155 Bay St

Port Melbourne, VIC 3207

03 9078 5776

Café on a wet Wednesday.

I often have Wednesday brunches with Marc, who works nearby. We have been systematically checking out the joints in Port Melbourne, with nice food and a good catch up as an incidental by-product. Seven:am is 5 minutes walk from my home. It had the aura of a decent coffee/brunch place. So we walked in.

Port Melbourne, as a whole, has some time to go before it finds its niche and settles into its own skin. Right now, I see new invading the old. Factories are being torn down. Apartments are sprouting like mushrooms. Yuppies are moving in. New residents must feel like ‘migrants’, pulled out from an established suburb and now living in this developing one. I glance at my silent neighbours whilst standing in the lift and still wonder whether I fit into this community at all.
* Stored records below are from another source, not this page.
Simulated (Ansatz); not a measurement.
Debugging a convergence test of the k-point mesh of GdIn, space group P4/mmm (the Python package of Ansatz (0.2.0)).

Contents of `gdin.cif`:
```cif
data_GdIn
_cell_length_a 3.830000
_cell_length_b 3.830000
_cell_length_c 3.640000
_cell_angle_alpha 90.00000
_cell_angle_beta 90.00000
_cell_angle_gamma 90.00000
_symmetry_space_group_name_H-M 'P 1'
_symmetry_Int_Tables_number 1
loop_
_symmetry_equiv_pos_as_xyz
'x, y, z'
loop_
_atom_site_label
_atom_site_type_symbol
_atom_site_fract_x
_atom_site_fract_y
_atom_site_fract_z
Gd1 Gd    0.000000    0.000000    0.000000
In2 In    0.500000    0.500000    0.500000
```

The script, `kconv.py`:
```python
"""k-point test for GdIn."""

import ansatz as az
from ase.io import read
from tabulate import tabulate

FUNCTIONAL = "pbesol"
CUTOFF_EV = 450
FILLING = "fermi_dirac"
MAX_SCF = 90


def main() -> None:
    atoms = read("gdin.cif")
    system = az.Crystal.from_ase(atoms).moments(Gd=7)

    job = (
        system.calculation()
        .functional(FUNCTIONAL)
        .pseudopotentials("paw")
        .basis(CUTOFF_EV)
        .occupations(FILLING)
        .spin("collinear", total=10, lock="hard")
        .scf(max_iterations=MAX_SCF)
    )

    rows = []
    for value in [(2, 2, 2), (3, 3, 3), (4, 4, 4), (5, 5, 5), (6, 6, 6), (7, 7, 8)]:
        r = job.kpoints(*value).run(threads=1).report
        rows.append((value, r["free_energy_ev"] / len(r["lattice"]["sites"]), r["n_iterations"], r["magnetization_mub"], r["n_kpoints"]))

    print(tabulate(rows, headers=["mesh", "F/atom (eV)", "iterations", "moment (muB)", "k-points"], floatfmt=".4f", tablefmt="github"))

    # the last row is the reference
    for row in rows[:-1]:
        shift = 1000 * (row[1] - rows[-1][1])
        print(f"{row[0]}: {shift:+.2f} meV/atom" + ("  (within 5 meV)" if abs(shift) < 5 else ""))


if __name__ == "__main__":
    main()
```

Seven:am’s fit-out has a typical ‘Port Melbourne’ feel to it. Modern-rustic, new mixed with old, uncertain. Despite this café’s intention to catch the rugged charm of joints along Brunswick St in Fitzroy, there still lingers a gawkish, newish feel here. As if the place hasn’t fully discovered and established its identity. I do like how they’ve converted a door frame into a table though. Also, the waitress was full of smiles and the Wednesday lack of crowd was very suitable for a cosy catch-up session.

I shouldn’t comment too much on the coffee or food. I’m still recovering from the flu and got a partially blocked nose. I like good coffee, but haven’t trained my taste buds enough to discern the subtleties in flavour from cup to cup. Put a blocked nose on top of that and you’d might as well serve me instant, ha ha. 

So here’s my ‘restrained’ coffee comment: My flat white was served not as hot as I’d like it to be. But I found it quite enjoyable, with just a mention that it could be slightly stronger. Delicious creamy milk! Pretty latte art too.

As for my brunch dish, I ordered “the ocean & earth”: house cured ocean trout, watercress salad, beetroot & asparagus, topped with poached eggs & finished with dukka

Actually, it was quite an intelligently thought out dish. The oceanic flavour of the trout went along well with the light earthiness of watercress. The watercress was a little stemmy though, and I think the beetroot came from a can. The eggs were poached well and the toast pieces, thankfully, weren’t heavily greased up with butter. The subtle little bursts of sesame seed and spice in the dukka gave surprising turns to each mouthful. That decorative dribble of balsamic vinegar glaze was quite nice too.

Good coffee and sincere food. The interior was a little awkward but I liked the quietness. I will probably come back again, maybe on a weekend, with a less blocked nose! Hopefully that future weekend brunch will still be as civilised as today’s.